Kintu. But. The full implication of the word is revealed as Johar raises himself slowly from the floor and slowly ties the turban around his head, assuming full stature. We see Singh in his prison cell, staring death in its face. He does so with amazing clarity, for it is his chosen path. He was 23 when he died.

Kintu” resounds through Johar’s narration too. He delivers it like a blow, coming back to it like a refrain, and the auditorium is shaken a little. Johar’s 2016 petition had led to the reading down of Article 377 in 2018 and decriminalisation of same-sex relations between consenting adults.

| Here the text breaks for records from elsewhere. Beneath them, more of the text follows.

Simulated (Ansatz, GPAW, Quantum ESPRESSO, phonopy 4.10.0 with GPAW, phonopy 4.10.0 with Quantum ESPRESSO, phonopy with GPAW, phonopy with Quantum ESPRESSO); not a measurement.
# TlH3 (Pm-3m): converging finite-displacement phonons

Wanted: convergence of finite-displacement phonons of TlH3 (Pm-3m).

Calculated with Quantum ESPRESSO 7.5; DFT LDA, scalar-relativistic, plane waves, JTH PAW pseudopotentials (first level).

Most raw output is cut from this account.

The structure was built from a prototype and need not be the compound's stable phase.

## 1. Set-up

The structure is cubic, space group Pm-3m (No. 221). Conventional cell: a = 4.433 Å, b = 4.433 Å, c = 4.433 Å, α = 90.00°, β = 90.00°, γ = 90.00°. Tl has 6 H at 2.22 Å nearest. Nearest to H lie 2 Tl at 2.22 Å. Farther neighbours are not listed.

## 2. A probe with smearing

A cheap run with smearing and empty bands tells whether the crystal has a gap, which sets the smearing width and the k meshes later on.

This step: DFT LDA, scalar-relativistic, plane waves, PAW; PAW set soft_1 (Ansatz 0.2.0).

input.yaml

“I was not born an atheist,” Johar says as Singh, who, like Johar, was a Sikh. As Singh writes in the essay on atheism, he was brought up under the influence of his grandfather, “an orthodox Arya Samajist”.

At school, “apart from morning and evening prayers, I used to recite ‘gayatri mantra’ for hours and hours.” He also preserved his “unshorn and unclipped long hair but I could never believe in the mythology and doctrines of Sikhism or any other religion”.

Kintu. His questioning deepened when he became a member of Hindustan Republican Association (HRA), which later became Hindustan Socialist Republican Association (HSRA).

He could no longer be “a romantic idealist”. He read Bakunin, the anarchist leader, some Marx, and much of Lenin, Trotsky and others “who had successfully carried out a revolution in their country”, he says. They were all atheists. “Bakunin’s ‘God and State’, though only fragmentary”, he found very interesting. He also read ‘Common Sense’, which he attributes to Nirlamba Swami, but was perhaps written by Soham Swami.

Unlike several of his colleagues, who believed in communist ideology yet hesitated to give up on god, he became convinced “as to the baselessness of the theory of existence of an almighty supreme being who created, guided and controlled the universe”.

The final test was when he was told that he would be given the death sentence. Yet he could not bring himself to pray. One prayed to God for some reward. That is why “He” was invented.

Kintu.

“I, or to be more precise, my soul, as interpreted in the metaphysical terminology shall all be finished there. Nothing further…. With no selfish motive or desire to be awarded here or hereafter, quite disinterestedly, have I devoted my life to the cause of independence, because I could not do otherwise,” he writes.

Singh was hanged on March 23, 1931, at Lahore Central Jail. He had killed police officer John Saunders in Lahore, mistaking him for the British senior police superintendent, James Scott, whom many considered responsible for the death of Lala Lajpat Rai. Singh was also accused of bombing the Central Legislative Assembly in Delhi, but given the death sentence for killing Saunders.

He wrote the essay on atheism between October 5 and 6, 1930, to also answer his colleagues who had charged him with vanity for having rejected God and religious faith. “Tanashah” means autocrat, despot, a charge his revolutionary colleagues had brought against him, as they felt he imposed his ideas on them habitually.

It was not just revolutionary ideas and arguments that coursed through his vein, Johar reminds us. Singh weaves into his presentation the story of Heer-Ranjha. Singh was particularly fond of Waris Shah’s Heer and of Ghalib. He was said to sing Heer in prison and kept a book of Ghalib’s poems.

“Call me by your name,” said Johar. True love dissolves binaries; with the love that Heer and Ranjha have for each other, Singh desired freedom. And looked at death straight in the eye.

One of his photographs shows him under arrest, sitting in a cot, his hair knotted on top of his head, his young, lean face looking intently at his visitor.

A lot has to be deleted to fit Singh into the macho Hindu nationalist scheme of things. If we see Singh as its poster boy, we have to remember not only his sacrifice but why he did what he did.